Antiquities minister set to inaugurate exhibition for recovered artefacts on Thursday
Nevine El-Aref, , Tuesday 12 Jan 2016
A temporary exhibition for recently recuperated artefacts that have been stolen and illegally smuggled out of Egypt is set to open on Thursday at the Egyptian Museum in Tahrir


At hall number 44 on the Egyptian Museum's first floor, a temporary exhibition telling the story behind a collection of recuperated stolen and illegally smuggled artefacts will open on Thursday.

The exhibition opens on the tenth annual Archeologists Day, a celebration organised by the antiquities ministry.

The exhibition is also being held to highlight the efforts made by the ministry to protect Egypt's heritage and in recovering stolen artefacts that were smuggled out of the country following the January 2011 uprising.

Minister of Antiquities Mamdouh Eldamaty told Ahram Online that the exhibition will put on show a collection of 226 objects from different eras of Egyptian civilizations that have been recovered from France, England, Denmark, Germany and the United States in 2014 and 2015.

"This is the fourth exhibition of its kind," Eldamaty said.

The exhibition will last until the end of November.

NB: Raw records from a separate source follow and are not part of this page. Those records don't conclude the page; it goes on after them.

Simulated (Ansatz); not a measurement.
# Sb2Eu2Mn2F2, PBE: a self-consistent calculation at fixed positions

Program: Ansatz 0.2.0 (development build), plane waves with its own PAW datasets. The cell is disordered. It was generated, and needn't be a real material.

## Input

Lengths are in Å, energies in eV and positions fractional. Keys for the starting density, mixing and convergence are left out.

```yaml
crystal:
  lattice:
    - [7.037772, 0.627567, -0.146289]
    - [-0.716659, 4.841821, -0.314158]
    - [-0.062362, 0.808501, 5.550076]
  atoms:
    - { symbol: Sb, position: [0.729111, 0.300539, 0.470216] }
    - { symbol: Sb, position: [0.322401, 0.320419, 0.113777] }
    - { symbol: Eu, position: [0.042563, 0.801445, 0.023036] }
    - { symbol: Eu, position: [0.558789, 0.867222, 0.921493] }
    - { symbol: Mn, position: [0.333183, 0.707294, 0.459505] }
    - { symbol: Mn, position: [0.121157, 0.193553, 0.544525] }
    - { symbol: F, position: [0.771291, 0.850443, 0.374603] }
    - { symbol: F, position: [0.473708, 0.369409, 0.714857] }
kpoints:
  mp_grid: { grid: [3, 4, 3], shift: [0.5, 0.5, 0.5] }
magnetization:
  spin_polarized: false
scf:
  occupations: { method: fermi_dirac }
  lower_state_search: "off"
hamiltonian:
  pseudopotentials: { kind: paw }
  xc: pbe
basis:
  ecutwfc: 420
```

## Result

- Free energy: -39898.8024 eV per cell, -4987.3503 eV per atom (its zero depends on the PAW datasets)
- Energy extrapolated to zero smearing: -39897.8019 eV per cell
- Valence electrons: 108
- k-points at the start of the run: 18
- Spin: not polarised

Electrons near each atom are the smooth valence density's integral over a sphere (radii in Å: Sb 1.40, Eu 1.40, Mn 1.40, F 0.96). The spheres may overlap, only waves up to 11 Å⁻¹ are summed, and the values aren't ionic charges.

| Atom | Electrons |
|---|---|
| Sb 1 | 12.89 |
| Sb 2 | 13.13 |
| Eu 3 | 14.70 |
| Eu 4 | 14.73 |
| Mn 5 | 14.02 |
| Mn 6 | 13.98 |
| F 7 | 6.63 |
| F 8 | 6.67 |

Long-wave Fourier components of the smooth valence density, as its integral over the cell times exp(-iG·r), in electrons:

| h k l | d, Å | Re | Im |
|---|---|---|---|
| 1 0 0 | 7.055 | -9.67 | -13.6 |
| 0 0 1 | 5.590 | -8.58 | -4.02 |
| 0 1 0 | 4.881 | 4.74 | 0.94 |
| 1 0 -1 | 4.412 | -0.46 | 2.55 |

The General Supervisor of the Egyptian Museum Khaled El-Enany also told Ahram Online that the ministry succeeded in recovering 722 artefacts.

50 were returned to Egypt in 2015, while the rest were returned in 2014.

El-Enany continued to say that Egypt proved its possession of 36 stolen and illegally smuggled objects to Spain and 122 to the United States.

Among them were three sarcophagi of an ancient Egyptian woman named Shesibemtisher, a coffin of a Graeco-Roman nobleman, 99 coins and five statuettes carved in stone.

El-Nany added that the ministry succeeded in stopping the sale of a unique ancient Egyptian statue that was on show in an auction hall in Germany in June, as well as a collection of 46 beads carved in faience that were on display in a jewelry exhibition in Berlin.